Vietnamese model advertising Pepsi beams down upon the morning rush hour in Ho Chi Minh City |
As North Vietnamese forces advanced through southern Vietnam in April 1975, one of the soldiers on the communist side was young Luong Anh Dung. A native of Hanoi, Mr. Dung was inspired by North Vietnamese leader Ho Chi Minh, and joined the Army, he says, to fight for his country's unification.
After the war, Mr. Dung extended his loyalty, and his skills as an artist, to Ho's Vietnamese Communist Party. For nearly three decades, he has been one of the Party's leading propaganda painters. He designs many of the stylistic billboards and banners that are everywhere in Vietnam, urging citizens to stay true to the socialist path.
But in the last 10 years, Mr. Dung has branched out. Now, he also sells his communist propaganda to curious Westerners for a profit.
"Nowadays, we have a market economy, and selling my paintings doesn't go against the policy of the country," he said. "If Uncle Ho was still alive, I'm sure he would approve."

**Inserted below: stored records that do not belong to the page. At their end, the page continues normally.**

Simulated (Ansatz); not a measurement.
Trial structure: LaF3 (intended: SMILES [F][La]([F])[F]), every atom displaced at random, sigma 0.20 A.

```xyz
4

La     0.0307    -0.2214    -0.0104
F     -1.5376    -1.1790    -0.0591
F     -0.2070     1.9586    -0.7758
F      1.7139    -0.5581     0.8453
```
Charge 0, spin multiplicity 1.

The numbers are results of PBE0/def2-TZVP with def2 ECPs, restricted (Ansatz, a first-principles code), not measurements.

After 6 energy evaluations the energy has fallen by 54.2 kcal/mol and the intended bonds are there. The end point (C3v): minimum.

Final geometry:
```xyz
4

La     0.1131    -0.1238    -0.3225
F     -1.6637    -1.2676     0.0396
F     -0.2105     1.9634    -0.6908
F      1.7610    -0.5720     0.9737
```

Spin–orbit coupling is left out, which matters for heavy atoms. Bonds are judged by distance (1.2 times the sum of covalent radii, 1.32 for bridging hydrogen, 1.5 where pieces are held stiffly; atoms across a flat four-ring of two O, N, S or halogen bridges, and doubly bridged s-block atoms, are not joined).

The irony of a communist propagandist-turned-entrepreneur speaks volumes about life in today's Vietnam. In the capital Hanoi, streets bustle with commerce beneath the socialist hammer-and-sickle insignia. Souvenir shops, Internet cafes, even once-banned bars and nightclubs, all vie for business - more enthusiastically if the customers pay in dollars.
The transformation began in the mid-1980s, when the Communist Party announced economic reforms known as "doi moi", or renewal.
Before the reforms, private commerce was banned, and the nation's farmers lived in agricultural collectives that handled all business and financial transactions. But "doi moi" allowed farmers to sell their crops individually. After that, the Party extended the freedom to engage in private enterprise to other sectors of the economy.
Another of Vietnam's budding entrepreneurs is Bui Thi Duyen, who used to work for a state utility company. In 1995, she left her job and opened a silk clothing shop in Hanoi's Old Quarter, and also the Polite Pub, one of the capital's oldest bars.
"Now it is capitalism. You are free to develop and have a good business with no problem at all. Life is getting much better compared to the old times," said Bui Thi Duyen. "There were fewer goods with fewer styles, then. Now, people have better income and better living standard."
Vietnam took its cue on allowing a free market, while the government and party keep firm control over political affairs from the Chinese, who began to open up their economy in the early 1980s.
Hanoi calls its blend of communism and capitalism a "market-based socialist economy." On the street these days, it's hard to locate the socialist part at all.
There are still some holdovers from the old command-economy days. Ramesh Adhikari, an economist with the Asian Development Bank, says the more than 2,000 state-owned companies, ranging from oil production to clothing factories, mean that Vietnam is not fully capitalist.
"It is moving toward a capitalist or market-based economy, but at the moment it may as well be characterized as a mixed economy. It's a bit of both," he described.
Still, there's no doubt Vietnamese have taken to private enterprise wholeheartedly. Nearly 50,000 privately owned businesses sprung up within two years after a new law, which eased restrictions on commercial enterprises, was passed in 2000.
Specialty shops now sell once forbidden imports like shortwave radios and satellite dishes. Laborers who once toiled in government collectives now flock to factories that supply to foreign companies such as Nike and The Gap.
And though foreigners are still banned from key sectors such as oil, the government recently lifted restrictions on overseas investment and products in other areas of the economy.
With Vietnam hoping to join the World Trade Organization later this year, it will likely be opening up more of its market to private enterprise, and even foreign competition. Thirty years after the communists won the Vietnam War, it increasingly looks like capitalism is winning the peace.